Files
MarxistEbook/README.md
2021-03-30 00:58:26 -05:00

52 lines
2.1 KiB
Markdown

#Marxist Ebook Scraper
Use this script alongside Calibre to pull any number of articles from [Marxists.org](marxists.org) and convert them into a single ebook.
#NOTE:
This is very much a work in progress, and may break frequently.
The index_crawler.py script seems much more successful so I'm working on that now.
It's roughly the same thing but the way it identifies chapters works better with various authors.
Rather than me documenting the ever-changing CLI, for now just use "python3 index_crawler.py --help". Note that there are placeholder arguments for some unimplemented features.
##Requirements
In addition to the python libraries listed in requirements.txt, this script requires [Calibre](https://calibre-ebook.com/) and its add-on [EpubMerge](https://www.mobileread.com/forums/showthread.php?t=169744). Right now the executables "ebook-merge" and "calibre-debug" must be in your path.
Marxist Ebook
##Usage
python3 marxistbook.py [-h] [-o OUTPUT] [-t TITLE] [-a AUTHOR] url [url ...]
positional arguments:
url urls to download
optional arguments:
-h, --help
show this help message and exit
-o OUTPUT, --output OUTPUT
name of output file
-t TITLE, --title TITLE
set the title manually
-a AUTHOR, --author AUTHOR
set the author manually (currently not working)
URLs should be one of two types: a table of contents, or an actual article.
A table of contents is a page like [this one](https://www.marxists.org/archive/lenin/works/1914/self-det/index.htm).
Each chapter will be downloaded individually, the links at the bottom of the page will be removed, and they will be merged into a single book.

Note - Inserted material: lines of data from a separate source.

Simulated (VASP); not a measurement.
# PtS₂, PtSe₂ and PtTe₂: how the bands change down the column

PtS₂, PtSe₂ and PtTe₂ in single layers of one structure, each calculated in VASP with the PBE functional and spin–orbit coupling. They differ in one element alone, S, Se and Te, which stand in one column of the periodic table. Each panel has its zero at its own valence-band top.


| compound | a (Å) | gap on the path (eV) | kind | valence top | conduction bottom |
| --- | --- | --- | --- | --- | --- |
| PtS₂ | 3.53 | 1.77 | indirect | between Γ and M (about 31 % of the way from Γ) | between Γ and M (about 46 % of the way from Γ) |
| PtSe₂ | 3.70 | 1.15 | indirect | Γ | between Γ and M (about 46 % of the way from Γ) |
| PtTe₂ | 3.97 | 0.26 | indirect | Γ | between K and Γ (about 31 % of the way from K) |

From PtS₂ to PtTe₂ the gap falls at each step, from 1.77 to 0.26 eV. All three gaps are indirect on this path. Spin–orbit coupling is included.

An article is a page like [this](https://www.marxists.org/archive/lenin/works/1912/jun/17.htm), which contains the actual text.
URLs of both types can be combined in any order. Each URL will be downloaded and made into an epub individually, then they will all be merged into a single book.
This book will be either converted or renamed, based on the output filetype.